Intro to Spark / RDDs

Apache Spark

Spark is a fast and general engine for large-scale data processing. The user writes a Driver Program containing the script that tells spark what to do with your data, and Spark builds a Directed Acyclic Graph (DAG) to optimize workflow. With a massive dataset, you can process concurrently across multiple machines.

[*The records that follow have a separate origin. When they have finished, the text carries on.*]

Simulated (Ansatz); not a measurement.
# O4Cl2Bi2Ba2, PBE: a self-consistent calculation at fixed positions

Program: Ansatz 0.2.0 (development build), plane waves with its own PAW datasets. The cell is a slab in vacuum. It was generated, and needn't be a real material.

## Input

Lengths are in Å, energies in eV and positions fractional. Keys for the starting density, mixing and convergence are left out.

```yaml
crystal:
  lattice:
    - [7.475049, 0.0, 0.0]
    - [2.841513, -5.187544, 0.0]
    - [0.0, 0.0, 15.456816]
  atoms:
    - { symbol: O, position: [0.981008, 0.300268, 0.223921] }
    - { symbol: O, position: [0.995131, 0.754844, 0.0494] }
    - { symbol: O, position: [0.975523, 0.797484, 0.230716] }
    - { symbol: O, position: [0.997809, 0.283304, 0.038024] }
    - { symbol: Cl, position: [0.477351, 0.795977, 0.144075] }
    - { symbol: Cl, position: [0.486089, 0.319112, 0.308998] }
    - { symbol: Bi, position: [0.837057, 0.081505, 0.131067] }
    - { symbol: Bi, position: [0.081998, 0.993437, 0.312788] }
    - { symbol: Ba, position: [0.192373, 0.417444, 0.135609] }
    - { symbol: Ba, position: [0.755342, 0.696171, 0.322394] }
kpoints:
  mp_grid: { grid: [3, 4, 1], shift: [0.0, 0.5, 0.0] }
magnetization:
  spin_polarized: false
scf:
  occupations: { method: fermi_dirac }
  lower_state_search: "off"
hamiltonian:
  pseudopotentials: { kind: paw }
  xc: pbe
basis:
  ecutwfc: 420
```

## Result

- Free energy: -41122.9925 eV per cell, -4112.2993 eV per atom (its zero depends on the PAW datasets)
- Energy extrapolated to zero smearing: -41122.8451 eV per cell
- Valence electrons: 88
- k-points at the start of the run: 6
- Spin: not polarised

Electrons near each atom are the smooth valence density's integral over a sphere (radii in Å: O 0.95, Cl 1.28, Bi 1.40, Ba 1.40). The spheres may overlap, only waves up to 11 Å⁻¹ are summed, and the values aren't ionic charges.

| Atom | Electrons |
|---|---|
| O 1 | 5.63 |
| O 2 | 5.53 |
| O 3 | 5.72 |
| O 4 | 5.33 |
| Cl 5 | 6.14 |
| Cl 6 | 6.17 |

Let's take a second to discuss the components of spark:

• Spark Core - All functionalities are build on this layer (task scheduling, memory management, fault recovery, and storage systems). Also has the API that defines Resilient Distributed Datasets (RDDs), which we will discuss later. There are 4 modules on this layer:
  • Spark Streaming - Live data streaming of data, such as log files. These APIs are similar to RDD.
  • MLib - Scalable machine learning library
  • Spark SQL - Library for working with structured data. Supports Hive, parquet, json, csv, etc.
  • GraphX - API for graphs and graph parallel execution. Clustering, classification, traversal, searching, and path-finding is possible in the graph. We'll come back to this much later on.

Why Scala?

You can use Spark with many languages; primarily Python, R, Java and Scala. I like Scala because it's functional, type-safe and JVM-friendly language. Also, since Spark is written in Scala, there is a slight overhead on running scripts in any other language. 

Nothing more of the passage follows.